Austere yet ornamental, his films led the new wave in India

Obituary: The world Kumar Shahani created

Kumar Shahani (1940-2024) wanted to develop a distinctive voice for Indian cinema. Photo courtesy: Kumar Shahani Archives



Nonika Singh

If one word can define a man, perhaps ‘passion’ could summarise the late Kumar Shahani. For the National Award-winning film director, creativity meant a lifetime of assiduous research. He learnt Hindustani classical music for years, not to become a musician, but only to go to the root of Indian culture, which is but deeply connected with music. Kumar studied Indian epic traditions under the Homi Bhabha Fellowship for nearly a decade and used the knowledge of women archetypes in his second feature film, ‘Tarang’, otherwise set in contemporary India.

Sanjay Shahani, his nephew and executive director, Edmonton Arts Council, Canada, uses another word, ‘rare’, for his uncle. “He understood both the practice and theory of cinema,” says he. Moreover, this disciple of Ritwik Ghatak, who later had an opportunity to work with French director Robert Bresson, known for minimalism, did not believe in the either/or approach. Thus, in Kumar’s works, both austerity and ornamentation could co-exist. His visual vocabulary was unique. “He used Kangra miniature paintings as a way of recalling cultural ethos of the place in throes of change,” says Sanjay.

Still from ‘Tarang’.

His exacting approach to cinema meant that after his first film ‘Maya Darpan’, he had to wait for 12 long years before ‘Tarang’ could see the light of day. He never saw cinema as a business proposition, which meant that several of his projects remained unfinished, including one on the history of the cotton movement, Amrita Sher-Gil and yet another based on ‘Anna Karenina’. Though he intended to cast Dimple Kapadia as Leo Tolstoy’s Anna, Sanjay observes, “He was not the one to be swayed by glamour or star power.”

Filmmaker Piyush Jha, a childhood friend of Sanjay, who had the opportunity to observe Kumar and his cinema up-close, recalls him as an artist first and foremost. For Kumar, cinema was not just the art of storytelling, but an art form in itself and he treated it with similar aesthetic sensibility and artistic sensitivity. Even though his movies were, and are, socially relevant and dealt with class struggle and labour issues, Piyush views his films as subtle and experiential. He recalls: “So artistic and immersive was his oeuvre, including documentary films like ‘The Bamboo Flute’, that watching them felt as if one had been to an art gallery.”

Still from ‘Var Var Vari’.

Not the one to copy, not even Bresson whom Kumar assisted, he wanted his students at the FTII, Pune, where he would deliver guest lectures, to develop an inimitable voice. Noted filmmaker and FTII alumnus Ketan Mehta recalls his illuminating lectures and perspectives on cinema and hails him as “the leading light of the Indian new wave cinema”. “Along with Mani Kaul and Adoor Gopalakrishnan, he was one of the path-breaking makers to have graduated from the FTII and guided others,” Ketan adds.

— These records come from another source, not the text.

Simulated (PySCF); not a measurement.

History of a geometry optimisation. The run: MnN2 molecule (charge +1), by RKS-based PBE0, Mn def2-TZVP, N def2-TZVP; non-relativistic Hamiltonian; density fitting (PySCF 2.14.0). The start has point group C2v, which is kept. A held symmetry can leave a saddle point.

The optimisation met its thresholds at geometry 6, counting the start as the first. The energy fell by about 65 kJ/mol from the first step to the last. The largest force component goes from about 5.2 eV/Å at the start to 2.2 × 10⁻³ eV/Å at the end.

While those who studied directly under him stand enriched, many new generation directors, such as Abhay Pannu of ‘Rocket Boys’ fame, are no less impressed by his craft. Abhay saw ‘Tarang’ in college and recalls being deeply moved by the authenticity and effectiveness of Kumar’s storytelling. The director’s idea of narration, however, was never simple. When he adapted literary works like Rabindranath Tagore’s ‘Char Adhyay’, he sought to explore spaces which words could not. He used natural sounds and paid as much attention to production as post-production. In his hands, rhythm, light and sound were also artistic tools.

Still from ‘Khayal Gatha’.

Subjects like hyper-nationalism, which he touched upon in ‘Char Adhyay’, are relevant even today. Sanjay puts Kumar’s understanding of nationalism in the context of the times he lived in. He opines, “If Ghatak was born in undivided Bengal, Kumar, born at Larkana in Sindh province of Pakistan in 1940, saw what havoc can be caused in the name of religion and nationalism. Today, we know how State can become violent under the garb of nationalism. He understood early on how nationalism was not a simple question of whether you are a patriot or not.”

Sanjay also remembers him as “a man of great intellectual curiosity” and “someone who never talked down and did not position himself on a pedestal”. However, no one can take away his exalted position. As Piyush says, “Whether he got his due or not, whether his legacy endures among his students… as we write the history of Indian cinema, his place as one of the tallest stalwarts of the parallel cinema movement can’t be questioned.”

Lest we forget, it was his deep desire to develop a distinctive new voice for Indian cinema that brought him back from France to India. And in his passing away recently, India has lost a rare gem. He said of other greats, “To remember what he did and not to repeat it.”

That would indeed be the best tribute to the visionary, too.